Treating a one-man operation differently from a Theme shop comes across as
preferential treatment. Either paying people to conduct Theme reviews in
order to have the opportunity to list a Theme as "Featured" is acceptable
or it is unacceptable - for anyone and everyone.
I honestly don't care which way the decision is made - but I very much care
that the decision is fair and consistent.

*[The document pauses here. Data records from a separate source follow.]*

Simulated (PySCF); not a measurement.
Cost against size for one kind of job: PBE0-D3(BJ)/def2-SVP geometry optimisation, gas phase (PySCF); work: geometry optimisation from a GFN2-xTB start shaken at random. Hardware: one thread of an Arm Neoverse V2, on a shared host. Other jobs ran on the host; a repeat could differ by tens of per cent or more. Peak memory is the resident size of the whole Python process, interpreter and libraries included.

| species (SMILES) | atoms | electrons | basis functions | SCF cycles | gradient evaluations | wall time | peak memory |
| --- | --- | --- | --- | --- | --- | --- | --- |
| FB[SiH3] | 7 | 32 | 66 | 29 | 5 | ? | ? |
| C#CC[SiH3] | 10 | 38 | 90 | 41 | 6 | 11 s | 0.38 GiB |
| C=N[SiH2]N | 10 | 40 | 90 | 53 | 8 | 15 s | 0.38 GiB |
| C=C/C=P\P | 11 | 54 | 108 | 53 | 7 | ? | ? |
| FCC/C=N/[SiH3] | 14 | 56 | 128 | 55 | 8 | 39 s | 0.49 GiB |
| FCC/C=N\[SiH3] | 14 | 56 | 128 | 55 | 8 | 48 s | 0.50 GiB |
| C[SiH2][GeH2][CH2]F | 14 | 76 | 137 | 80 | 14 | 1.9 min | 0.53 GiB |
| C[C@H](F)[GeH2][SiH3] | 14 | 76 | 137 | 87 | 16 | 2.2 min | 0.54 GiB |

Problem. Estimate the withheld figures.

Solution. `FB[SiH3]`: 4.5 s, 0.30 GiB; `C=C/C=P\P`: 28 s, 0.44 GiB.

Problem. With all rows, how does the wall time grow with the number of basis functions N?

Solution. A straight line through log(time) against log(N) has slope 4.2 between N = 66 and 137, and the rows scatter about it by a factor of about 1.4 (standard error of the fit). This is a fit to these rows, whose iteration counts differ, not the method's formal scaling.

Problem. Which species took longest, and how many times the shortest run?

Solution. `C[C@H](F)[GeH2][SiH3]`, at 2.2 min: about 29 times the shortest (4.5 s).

On Wed, Jan 29, 2014 at 9:52 AM, Otto <otto at ottodestruct.com> wrote:
> On Wed, Jan 29, 2014 at 8:44 AM, Chip Bennett <chip at chipbennett.net>
> wrote:
> > For the sake of discussion: how is this any different from commercial
> Theme
> > shops paying their employees to perform Theme reviews, with the expressed
> > intent of ensuring that one of the Theme shop's Themes gets listed as
> > featured?
>
> A theme shop doesn't hire somebody to review themes, they hire them to
> create themes.
>
> I would argue that reviewing themes makes one a better theme developer
> overall. It should be the goal of a "theme shop" to improve their own
> abilities and such. Getting themes featured would be a possible
> side-benefit only.
>
> And realistically, if that's their marketing strategy, it's kind of a
> crappy one. They'd be better off advertising in other ways. The
> featured themes area is not how most people find themes.
>
>
> > In other words: why is it acceptable for commercial Theme shops to
> engage in
> > this sort of financial transaction to gain a benefit from WordPress.org,
> but
> > not for non-commercial developers?
>
> There is a difference between paying somebody for their work vs.
> paying them to exploit one of our programs.
>
> If everybody really thinks that this is acceptable, then the incentive
> program has ultimately failed and should be replaced with one that is
> not subject to being gamed like this.